A) Activate host with NUMA aware KSM policy
  1. Refactor engine class InitVdsOnUpCommand to send VDSM the current NUMA aware KSM policy value.
  2. Refactor VDSM command SetMOMPolicyParameters to accept NUMA aware KSM policy. And make the VDSM side modification to receive the command. Preserving host performance.
  3. On MoM update KSM controller and collector to identify new parameter. Also update the KSM policy to reflect the KSM with ksm_across_nodes flag life-cycle logic.
B) Update cluster with NUMA aware KSM policy using REST api
  1. Refactor engine class UpdateVdsGroupCommand. At execution: concurrently distributed the NUMA aware KSM policy values to each active host (calling VDSM command SetMOMPolicyParameters as in section A above).
  2. Update REST api.xsd rsdl file and mapping classes
  3. On VDSM and MoM side use the design from section A above.
C) Update cluster with NUMA aware KSM policy using GUI

In addition to the design from section B) above. Add radio buttons to engine GUI ClusterPopup at the bottom enabled by KSM checkbox. As in the picture bellow: ==== D) Adding new cluster with NUMA aware KSM policy using REST api ==== Refactor engine class AddVdsGroupCommand. Add validation to NUMA aware KSM policy value.

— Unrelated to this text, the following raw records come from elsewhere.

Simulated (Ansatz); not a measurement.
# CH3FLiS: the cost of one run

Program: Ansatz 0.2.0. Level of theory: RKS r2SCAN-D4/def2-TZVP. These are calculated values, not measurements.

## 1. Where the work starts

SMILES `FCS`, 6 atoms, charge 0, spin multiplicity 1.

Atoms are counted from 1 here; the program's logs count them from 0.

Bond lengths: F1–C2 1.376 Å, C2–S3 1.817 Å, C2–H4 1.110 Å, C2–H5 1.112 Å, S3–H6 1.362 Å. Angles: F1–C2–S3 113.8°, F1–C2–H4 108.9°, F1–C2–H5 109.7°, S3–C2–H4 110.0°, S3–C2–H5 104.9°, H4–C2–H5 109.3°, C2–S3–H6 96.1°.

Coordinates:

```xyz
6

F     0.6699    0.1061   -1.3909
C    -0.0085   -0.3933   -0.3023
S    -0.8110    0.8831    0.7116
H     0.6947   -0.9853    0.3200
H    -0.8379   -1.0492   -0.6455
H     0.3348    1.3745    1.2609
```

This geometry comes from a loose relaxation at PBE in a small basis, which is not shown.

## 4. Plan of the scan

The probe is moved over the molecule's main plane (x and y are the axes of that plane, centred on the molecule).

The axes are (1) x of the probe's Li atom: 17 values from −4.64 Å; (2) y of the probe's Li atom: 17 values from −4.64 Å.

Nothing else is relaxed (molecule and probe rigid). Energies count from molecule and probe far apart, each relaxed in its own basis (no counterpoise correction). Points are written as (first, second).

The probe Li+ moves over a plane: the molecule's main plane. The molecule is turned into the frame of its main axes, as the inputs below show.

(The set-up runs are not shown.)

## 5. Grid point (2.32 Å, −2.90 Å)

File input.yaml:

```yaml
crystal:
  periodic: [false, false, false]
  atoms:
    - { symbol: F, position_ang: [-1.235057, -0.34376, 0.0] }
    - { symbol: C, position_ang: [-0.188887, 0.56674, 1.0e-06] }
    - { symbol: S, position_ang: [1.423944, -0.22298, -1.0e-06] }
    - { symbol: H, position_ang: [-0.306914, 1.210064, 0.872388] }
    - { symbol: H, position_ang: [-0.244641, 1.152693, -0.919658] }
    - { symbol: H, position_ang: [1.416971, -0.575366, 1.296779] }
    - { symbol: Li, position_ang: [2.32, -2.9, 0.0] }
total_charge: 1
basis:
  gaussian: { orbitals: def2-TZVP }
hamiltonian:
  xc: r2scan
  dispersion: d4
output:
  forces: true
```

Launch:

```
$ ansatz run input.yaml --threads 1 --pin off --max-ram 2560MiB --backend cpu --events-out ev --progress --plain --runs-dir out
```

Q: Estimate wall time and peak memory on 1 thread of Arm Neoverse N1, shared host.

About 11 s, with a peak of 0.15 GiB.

E) Adding new cluster with NUMA aware KSM policy using GUI

Apply the GUI changes in section C above. And the design in section D above.

Benefit to oVirt

  1. Optimize host performance, by optimizing NUMA performance with KSM memory saving.
  2. Effectively apply KSM policy to all active host at request time, not requiring maintenance-activation.

Data and entities

  • Database – update vds_groups table (boolean, default = true, not null)
  • Database – update stored procedure insertvdsgroups
  • Database – update stored procedure updatevdsgroups
  • Database – Schema upgrade script.
  • Class VdsGroupDAODbFacadeImpl - update
  • Class VDSGroup – update

REST api

  • File api.xsd - update
  • File rsdl_metadata.yaml - update
  • Class ClusterMapper – update

oVirt engine backend

  • Class MomPolicyVDSParameters – update
  • Class InitVdsOnUpCommand – update
  • Class AddVdsGroupCommand – update
  • Class UpdateVdsGroupCommad – update
  • Class SetMOMPolicyParametersVDSCommand – update
  • Class VDSProperties - update

oVirt engine GUI

  • Class ClusterPopupView – update
  • File clusterPopupView.ui.xml – update
  • Class ClusterModel – update

VDSM

  • File supervdsmServer – update
  • Class vdsm/momIF.py – update

MoM

  • Class controller file KSM.py – update
  • Class collector file HostKSM.py – update
  • Policy file File KSM.rules -update

Testing

Following are test scenarios for this feature. Required: A cluster with 2 NUMA capable hosts

Activate host with NUMA aware KSM policy

This test can be performed with REST or GUI. Initial set up: Take all hosts in clusters on maintenance. Set cluster with with NUMA aware KSM policy = KSM share NUMA nodes (the default). ==== Test 1 – system test ====

  1. Using oVirt engine, activate 1 host
  2. When host is up :Verify: On host file /sys/kernel/mm/ksm/merge_across_nodes contains 1 .
  3. Take host 1 on maintenance
  4. When host is on maintenance

    Update cluster with with NUMA aware KSM policy = KSM per each NUMA nodes.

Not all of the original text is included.